From: Brian Norris <computersforpeace@gmail.com>
To: David Mosberger <davidm@egauge.net>
Cc: gsi@denx.de, linux-mtd@lists.infradead.org, pekon@ti.com,
dedekind1@gmail.com
Subject: Re: [PATCH v4 5/5] mtd: nand: Improve bitflip detection for on-die ECC scheme.
Date: Tue, 1 Apr 2014 00:50:20 -0700 [thread overview]
Message-ID: <20140401075020.GD6400@brian-ubuntu> (raw)

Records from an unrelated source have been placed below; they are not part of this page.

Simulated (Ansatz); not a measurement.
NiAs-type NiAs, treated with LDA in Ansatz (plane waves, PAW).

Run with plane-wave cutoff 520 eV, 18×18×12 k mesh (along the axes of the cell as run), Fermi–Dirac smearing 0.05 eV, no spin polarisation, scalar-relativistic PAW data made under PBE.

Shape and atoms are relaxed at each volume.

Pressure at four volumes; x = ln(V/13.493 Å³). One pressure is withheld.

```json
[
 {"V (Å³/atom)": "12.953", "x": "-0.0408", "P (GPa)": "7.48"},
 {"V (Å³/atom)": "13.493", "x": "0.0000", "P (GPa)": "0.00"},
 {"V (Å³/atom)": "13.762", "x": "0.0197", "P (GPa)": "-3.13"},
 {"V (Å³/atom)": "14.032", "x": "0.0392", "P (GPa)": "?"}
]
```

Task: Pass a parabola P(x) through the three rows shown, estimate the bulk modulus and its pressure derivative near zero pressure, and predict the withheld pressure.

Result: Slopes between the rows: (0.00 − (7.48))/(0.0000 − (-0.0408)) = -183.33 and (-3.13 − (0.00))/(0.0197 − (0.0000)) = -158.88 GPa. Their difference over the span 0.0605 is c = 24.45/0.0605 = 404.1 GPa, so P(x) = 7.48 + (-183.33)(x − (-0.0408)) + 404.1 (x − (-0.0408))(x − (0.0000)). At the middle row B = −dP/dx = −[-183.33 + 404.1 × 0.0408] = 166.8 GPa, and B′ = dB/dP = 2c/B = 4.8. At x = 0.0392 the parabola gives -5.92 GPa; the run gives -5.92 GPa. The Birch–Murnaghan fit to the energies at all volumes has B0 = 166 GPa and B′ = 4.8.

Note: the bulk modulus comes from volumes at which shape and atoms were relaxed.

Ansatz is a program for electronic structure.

In-Reply-To: <1396308537-16013-6-git-send-email-davidm@egauge.net>
On Mon, Mar 31, 2014 at 05:28:57PM -0600, David Mosberger wrote:
> When NAND_STATUS_REWRITE is set, there is no direct indication as to
> how many bits have were flipped. This patch improves the existing
> code by manually counting the number of bitflips, rather than just
> assuming the worst-case of mtd->bitflip_threshold. This avoids
> unnecessary rewrites, e.g., due to a single stuck bit.
>
> Signed-off-by: David Mosberger <davidm@egauge.net>
> ---
> drivers/mtd/nand/nand_base.c | 90 ++++++++++++++++++++++++++++++++++++++++--
> 1 file changed, 86 insertions(+), 4 deletions(-)
>
> diff --git a/drivers/mtd/nand/nand_base.c b/drivers/mtd/nand/nand_base.c
> index 834352a..80cfaa8 100644
> --- a/drivers/mtd/nand/nand_base.c
> +++ b/drivers/mtd/nand/nand_base.c
> @@ -1272,6 +1272,84 @@ static int nand_read_subpage(struct mtd_info *mtd, struct nand_chip *chip,
> return max_bitflips;
> }
>
> +static int
> +set_on_die_ecc(struct mtd_info *mtd, struct nand_chip *chip, int on)
> +{
> + u8 data[ONFI_SUBFEATURE_PARAM_LEN] = { 0, };
> +
> + if (chip->ecc.mode != NAND_ECC_HW_ON_DIE)
> + return 0;
I think this check is unnecessary, and probably wrong. The caller should
make sure not to call this for devices that don't support it. Or else,
there should at least be an error code, like -EOPNOTSUPP.
> +
> + if (on)
> + data[0] = ONFI_FEATURE_ARRAY_OP_MODE_ENABLE_ON_DIE_ECC;
> +
> + return chip->onfi_set_features(mtd, chip,
> + ONFI_FEATURE_ADDR_ARRAY_OP_MODE, data);
> +}
This should be implemented on a per-vendor basis and provided as a
callback (perhaps chip->set_internal_ecc()?). Then, you would only make
chip->set_internal_ecc non-NULL for flash that support it.
> +
> +/*
> + * Return the number of bits that differ between buffers SRC1 and
> + * SRC2, both of which are LEN bytes long.
> + *
> + * This code could be optimized for, but it only gets called on pages
> + * with bitflips and compared to the cost of migrating an eraseblock,
> + * the execution time here is trivial...
> + */
> +static int
> +bitdiff(const void *s1, const void *s2, size_t len)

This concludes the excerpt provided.